Friday, June 26, 2009

First Summer Inspection

Did my first summer inspection today, I guess the first day of summer was just a few days ago, oh well.

I do tend to have a bit of a hands off approach when it comes to beekeeping, I'm not the type of guy to inspect his hives every week. I tend to go a month or more between inspections. Hopefully that will change this year as I now have a handful of hives that should be able to be consistently producing throughout the summer.

The year in recapitulation: This spring I started with four hives. One hive is the one that I bought as a nuc from Dixie two years ago when I lived in Springdale. Three hives came from the five I transported from Oregon. One of those was a standard size cell never treated hive that was given to me. In May or so, I received two more nucs from Dixie, this time in deep frames (thanks Don.) I had intended to do inspections and work the hives before I left for Honduras the second week of June, but at the end of the day, I just didn't have enough time so I just stuck boxes of foundation on the top of the single deep box of each hive. I had also split the hive originally purchased and gave the new hive five frames of brood and the queen. I also put a single deep on top of this hive before I left.

As I was writing below, I realized I needed a documentation system, so here goes.

Hive # Description
1 Originally purchased from Dixie in 2007 currently housed in a doublewide
2 Split from #1, contains queen from #1, five frames of brood. Added box foundation June 8
3 Hive from Oregon, barely survived winter, winner best performance so far this year
4 Gifted Oregon hive, housed in doublewide
5 Purchased this year from Dixie, hived in one box, deep added June 8
6 Purchased this year from Dixie, hived in one box, deep added June 8
7 From Oregon, acceptable performance, now in 4 deeps.

Forward to today.

Started by inspecting one of the Oregon hives. It looked ok, nothing special though.
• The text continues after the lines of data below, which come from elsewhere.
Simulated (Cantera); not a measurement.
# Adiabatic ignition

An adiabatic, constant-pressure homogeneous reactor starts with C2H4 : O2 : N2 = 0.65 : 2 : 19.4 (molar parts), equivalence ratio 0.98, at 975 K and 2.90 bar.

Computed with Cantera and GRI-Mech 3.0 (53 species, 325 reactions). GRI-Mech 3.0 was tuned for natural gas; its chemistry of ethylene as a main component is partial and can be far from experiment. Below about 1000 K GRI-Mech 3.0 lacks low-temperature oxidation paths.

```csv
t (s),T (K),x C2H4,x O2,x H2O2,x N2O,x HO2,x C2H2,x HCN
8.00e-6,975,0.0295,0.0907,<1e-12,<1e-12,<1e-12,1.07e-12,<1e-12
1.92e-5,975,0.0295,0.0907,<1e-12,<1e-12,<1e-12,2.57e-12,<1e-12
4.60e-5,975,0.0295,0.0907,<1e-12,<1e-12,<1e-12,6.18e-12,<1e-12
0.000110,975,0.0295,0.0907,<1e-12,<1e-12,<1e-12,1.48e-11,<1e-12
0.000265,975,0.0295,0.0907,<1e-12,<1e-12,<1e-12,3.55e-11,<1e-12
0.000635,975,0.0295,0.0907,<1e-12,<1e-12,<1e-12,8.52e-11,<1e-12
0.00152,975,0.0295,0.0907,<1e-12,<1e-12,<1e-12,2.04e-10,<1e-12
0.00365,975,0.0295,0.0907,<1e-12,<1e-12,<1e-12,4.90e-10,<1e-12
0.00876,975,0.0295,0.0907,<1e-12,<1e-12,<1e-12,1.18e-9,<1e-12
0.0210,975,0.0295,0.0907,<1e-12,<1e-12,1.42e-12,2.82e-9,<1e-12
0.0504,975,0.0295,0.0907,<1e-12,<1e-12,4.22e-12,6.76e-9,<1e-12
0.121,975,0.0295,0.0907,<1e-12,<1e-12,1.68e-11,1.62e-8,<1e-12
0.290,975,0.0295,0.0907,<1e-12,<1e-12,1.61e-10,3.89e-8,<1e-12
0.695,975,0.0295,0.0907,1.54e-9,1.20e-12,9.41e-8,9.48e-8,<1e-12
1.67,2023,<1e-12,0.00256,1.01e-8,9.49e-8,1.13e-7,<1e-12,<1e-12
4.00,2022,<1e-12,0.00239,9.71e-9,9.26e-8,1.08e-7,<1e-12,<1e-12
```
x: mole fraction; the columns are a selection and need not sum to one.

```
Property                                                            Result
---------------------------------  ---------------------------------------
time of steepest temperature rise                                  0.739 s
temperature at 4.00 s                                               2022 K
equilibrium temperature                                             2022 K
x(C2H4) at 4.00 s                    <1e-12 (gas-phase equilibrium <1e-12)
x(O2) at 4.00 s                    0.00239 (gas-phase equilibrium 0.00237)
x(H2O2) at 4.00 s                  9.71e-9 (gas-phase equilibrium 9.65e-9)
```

Then moved on to one of the new hives. I popped the top and realized immediately that it was time for another box, and keep in mind, this box had been on there for about 2.5 weeks or so. So I went and got the gear I needed and came back and started to take the hive apart to insert frames in key places. My rule of thumb for today ended up being the following. In each hive, I took the bottom two boxes and mixed in an empty box of foundation. Two frames in the bottom box and four frames in each of the next two with the new box comprising the third box up and containing the displaced frames from the lower two and the four new foundation frames. I did this on each of the hives except the two doublewides which I will explain later. That same manipulation was done on each of the new hives and the split from the original purchased hive.

Hive three is doing very well with a packed out top deep. I added a new deep at position 3 with foundation 2-4-4, I'm going to need to harvest this one soon, I don't want them to swarm.

Hives 1 and 2 are a special case. 2 was started from one, and seems to be doing fantastically. 1 is queenless with laying workers, so I took two frames with some brood including eggs from 2 and put it in 1, we'll see if it survives. If not, 2 will become 1 again since the hives will be merged. If that happens, I just need to time it right so that when 1 dies, it won't get robbed out because it has alot of uncapped honey. I think maybe I should have left more brood with eggs in 1, I may have taken too many. 2 did start out quite well though.

The problem is, now with a number of hives doing quite well, I don't have enough boxes to complete the configuration. With seven hives on a 5 box unlimited broodnest configuration, I need the equivalent of 35 boxes of which I have 34. Fortunately I cancelled the three new queens from Dixie, decided to get on the top of the list for three nucs for next year. but I do still have the freshly made lids for those. If 1 fails, I will have what I need, but I would rather that it succeed. I do have seven boxes in the shop with nothing useful in them however. They need to be filled with the existing new frames I have and then the old frames need to be cleaned out and installed with new foundation until I have what I need.

One thing of note for all of today was that all of the hives were a bit feisty. I think I got stung at most of the hives, totalling around a dozen stings or so. I got several in my right wrist which is now swollen. It seemed that the bees needed excessive smoke to keep them occupied. This may be because it has not rained (beside yesterday) for approaching two weeks and it was getting kind of dry. Though there is plenty of clover on my property, the flowers may have been shutting down nectar production due to the dryness. This could have led to temperamental bees. The sting that hurt the most was on my knee, my pants have a hole there. I felt another bee climbing up my pants on my upper leg, so I waited until I knew exactly where she was and then hit her (and me) pretty hard with my hive tool. It hurt a bit, but succeeded in killing her without stinging me.

I need to order some bottling tools now that I know I have honey that needs harvesting.